Today’s theme is “damaged,” brought to you by Sally Rooney’s Normal People (the book, not the TV show).
My good friend K says Normal People is an accurate portrayal of how relationships work. If this is how relationships work, it’s little wonder most of them go kaput.
Normal People is about a young man and a young woman who hook up in their final year of high school and go on to attend the same university together. They have sex the whole time. It’s the biggest thing that connects them, the sex. They both have inner demons: the man is working-class, obsessed with being accepted and incapable of (or unwilling to) admit how much he likes her; the woman is rich, so she has the luxury of not giving a shit, but her life would be better if her brother wasn’t a physically abusive dickbag. Something about sleeping with each other makes them feel normal, or whatever way they believe normal is supposed to feel, and so they sleep together a lot, because apparently, that is what normal people do.
Young, horny and damaged: they’re normal people. Normal people who internalize too much.
A lot of feelings left unsaid fall by the wayside. Even if they’ve convinced themselves in some twisted way that they are only ever really truly honest – with themselves and to each other – when they’re together, they’re so busy having sex, at the end of it all, they’re so exhausted, they’re unable to form more than a few sentences. So it becomes all about internalizing, which forms the on-off dynamic of their exhausting, drawn out relationship. It sounds convoluted, but it’s really very simple. If they could stop for a minute and make time for an actual, honest conversation, maybe then they wouldn’t be so fucked up. I spent a lot of time i internally screaming at these two to JUST TELL EACH OTHER HOW YOU FEEL, because guess what? People can’t read minds.
But no one wants to read about a perfectly normal relationship. It’s boring. People want drama. They want tears. They want hurt feelings, and slammed doors, and aggressive break-up sex, or aggressive make-up sex, and moments where the heroine decides she’ll just go ahead and let men treat her like dirt because it’s the only time she really thinks she can feel something. People want to read about broken people. It’s the new escapism. And it works, because it’s true – perfectly normal relationships are boring. Nothing happens. There is no conflict. And conflict is what makes a story worth reading.
I like conflict. I just don’t like it when a particular conflict can be avoided. A relationship works when people are honest with themselves and with each other. Do normal people not talk to each other anymore? Relationships can’t work if no one in it wants to talk about it. And bodies can only say so much. Great sex isn’t a bad way to get a relationship going. Sometimes, it really is all about the horizontal tango. It’s certainly a fun way to spend the first few months of being together. But people can’t just bone all the time, and sex can’t function as a substitute for honest communication. Great sex doesn’t fix everything.

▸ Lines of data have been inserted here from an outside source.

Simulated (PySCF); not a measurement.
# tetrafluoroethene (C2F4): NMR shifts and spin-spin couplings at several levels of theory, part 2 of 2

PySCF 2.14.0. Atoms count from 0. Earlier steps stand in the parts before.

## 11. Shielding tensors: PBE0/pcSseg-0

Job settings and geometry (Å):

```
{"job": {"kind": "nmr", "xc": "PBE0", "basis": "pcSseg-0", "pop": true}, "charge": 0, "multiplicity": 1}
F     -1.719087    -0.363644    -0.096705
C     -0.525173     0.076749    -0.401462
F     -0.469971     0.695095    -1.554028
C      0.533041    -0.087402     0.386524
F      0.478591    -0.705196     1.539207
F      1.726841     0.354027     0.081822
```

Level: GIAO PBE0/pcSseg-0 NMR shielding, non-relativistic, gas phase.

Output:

Maybe to some it’s just more romantic to be troubled, to have issues, to be damaged. Sometimes I wonder if people have fallen in love with the idea of being damaged, being conflicted. It’s as if being such frees them from the burden of having to be actual individuals who are accountable for their own actions, and anyone who says otherwise doesn’t understand how hard it is just to breathe, waaah, I’m the victim here, waaah. I’m not interested in assigning blame. I’m interested in: what are you going to do about your current circumstances? How are you going to fix it?
It’s why the character I would get along with the best in Normal People is Niall, the roommate. “Niall is a practical person,” the hero thinks. “He shows compassion in practical ways.” I like Niall. I like practical people. That’s just my version of normal.